2. Alleged Instructional Errors
Appellant contends the trial judge committed several instructional
errors. First, he contends the court should have instructed the jury
with CALJIC No. 14.95 (felony vandalism) and given a formal
instruction on the lesser included crime of misdemeanor vandalism.*fn5
Second, he contends the jury was improperly instructed
that it could aggregate damages from separate acts of vandalism
against the property of different victims. Finally, he contends the
instructions impermissibly allowed the jury to aggregate damages from
multiple acts of vandalism in the absence of a single general impulse,
intention or plan.
We independently "assess whether instructions correctly state[d] the law [citations] and also whether instructions effectively direct[ed] a finding adverse to a defendant by removing an issue from the jury's consideration [citations]." (People v. Posey (2004) 32 Cal.4th 193, 218.) In deciding whether instructional error occurred, this court "determine[s] whether it is reasonably likely the jurors understood the instruction as appellant suggests. [Citation.] In making that determination, we must consider several factors including the language of the instruction in question [citation], the record of the trial [citation], and the arguments of counsel. [Citation.]" (People v. Nem (2003) 114 Cal.App.4th 160, 165.)

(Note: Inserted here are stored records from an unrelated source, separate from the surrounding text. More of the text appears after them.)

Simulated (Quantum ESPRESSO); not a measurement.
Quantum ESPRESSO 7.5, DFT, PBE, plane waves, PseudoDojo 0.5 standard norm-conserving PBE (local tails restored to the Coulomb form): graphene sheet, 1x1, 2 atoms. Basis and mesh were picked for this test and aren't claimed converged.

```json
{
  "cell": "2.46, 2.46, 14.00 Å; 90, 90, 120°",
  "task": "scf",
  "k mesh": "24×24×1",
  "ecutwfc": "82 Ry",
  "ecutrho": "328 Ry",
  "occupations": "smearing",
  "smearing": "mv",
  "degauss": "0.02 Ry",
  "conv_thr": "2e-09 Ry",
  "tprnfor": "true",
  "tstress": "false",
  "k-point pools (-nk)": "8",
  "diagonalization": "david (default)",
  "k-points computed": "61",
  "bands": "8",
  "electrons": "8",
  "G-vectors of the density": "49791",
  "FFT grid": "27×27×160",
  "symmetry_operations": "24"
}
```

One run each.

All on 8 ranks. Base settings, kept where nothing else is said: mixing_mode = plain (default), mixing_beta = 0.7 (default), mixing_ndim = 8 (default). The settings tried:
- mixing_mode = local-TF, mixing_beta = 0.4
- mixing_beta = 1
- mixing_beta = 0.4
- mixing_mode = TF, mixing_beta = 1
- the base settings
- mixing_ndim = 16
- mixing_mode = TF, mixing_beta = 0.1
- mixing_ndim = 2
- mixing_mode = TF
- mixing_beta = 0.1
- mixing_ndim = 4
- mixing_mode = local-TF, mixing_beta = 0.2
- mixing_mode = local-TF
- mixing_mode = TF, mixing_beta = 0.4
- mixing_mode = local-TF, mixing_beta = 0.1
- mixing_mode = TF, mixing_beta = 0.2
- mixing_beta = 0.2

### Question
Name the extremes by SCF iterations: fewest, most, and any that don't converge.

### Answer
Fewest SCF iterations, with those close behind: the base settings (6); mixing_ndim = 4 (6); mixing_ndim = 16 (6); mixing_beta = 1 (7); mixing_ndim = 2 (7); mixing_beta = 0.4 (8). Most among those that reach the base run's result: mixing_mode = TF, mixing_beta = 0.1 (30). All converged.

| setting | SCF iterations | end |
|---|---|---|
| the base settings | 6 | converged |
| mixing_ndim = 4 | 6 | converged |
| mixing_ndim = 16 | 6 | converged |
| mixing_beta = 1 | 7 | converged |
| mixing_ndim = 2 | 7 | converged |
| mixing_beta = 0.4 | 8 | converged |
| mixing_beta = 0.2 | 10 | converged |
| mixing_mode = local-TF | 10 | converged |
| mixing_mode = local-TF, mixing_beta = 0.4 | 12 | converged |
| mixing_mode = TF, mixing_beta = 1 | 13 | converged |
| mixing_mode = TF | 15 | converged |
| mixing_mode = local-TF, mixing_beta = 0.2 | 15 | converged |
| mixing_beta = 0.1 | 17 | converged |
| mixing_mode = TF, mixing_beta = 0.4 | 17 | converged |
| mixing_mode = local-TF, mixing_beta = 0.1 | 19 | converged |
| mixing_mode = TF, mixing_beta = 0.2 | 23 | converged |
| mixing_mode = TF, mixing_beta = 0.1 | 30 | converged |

Although the trial judge could have given CALJIC No. 14.95 and a formal instruction on the lesser included offense of misdemeanor vandalism, the trial court did not err by instructing the jury with CALCRIM Nos. 2900 and 2901. The jury was instructed with CALCRIM No. 2900 on vandalism, and appellant does not challenge the correctness of that instruction. The jury was also instructed, pursuant to CALCRIM No. 2901, to make a finding on the amount of damages resulting from the vandalism. Instructing the jury in this manner has been approved by the Judicial Council of California. The Bench Notes for CALCRIM No. 2900 provide: "If the court is instructing on both the felony and the misdemeanor offenses, give CALCRIM No. 2901, Vandalism: Amount of Damage, with this instruction." (Italics omitted.) That is what the court did. The jury found appellant liable for vandalism; had it found that damages were less than $400, appellant's conviction would have been for misdemeanor vandalism. Thus, on this record, there was no error. The jury was properly instructed on the substantive elements of the crime of vandalism, which are the same whether the charge is for felony or misdemeanor vandalism. There was no need to provide a duplicative instruction on the lesser included offense of misdemeanor vandalism.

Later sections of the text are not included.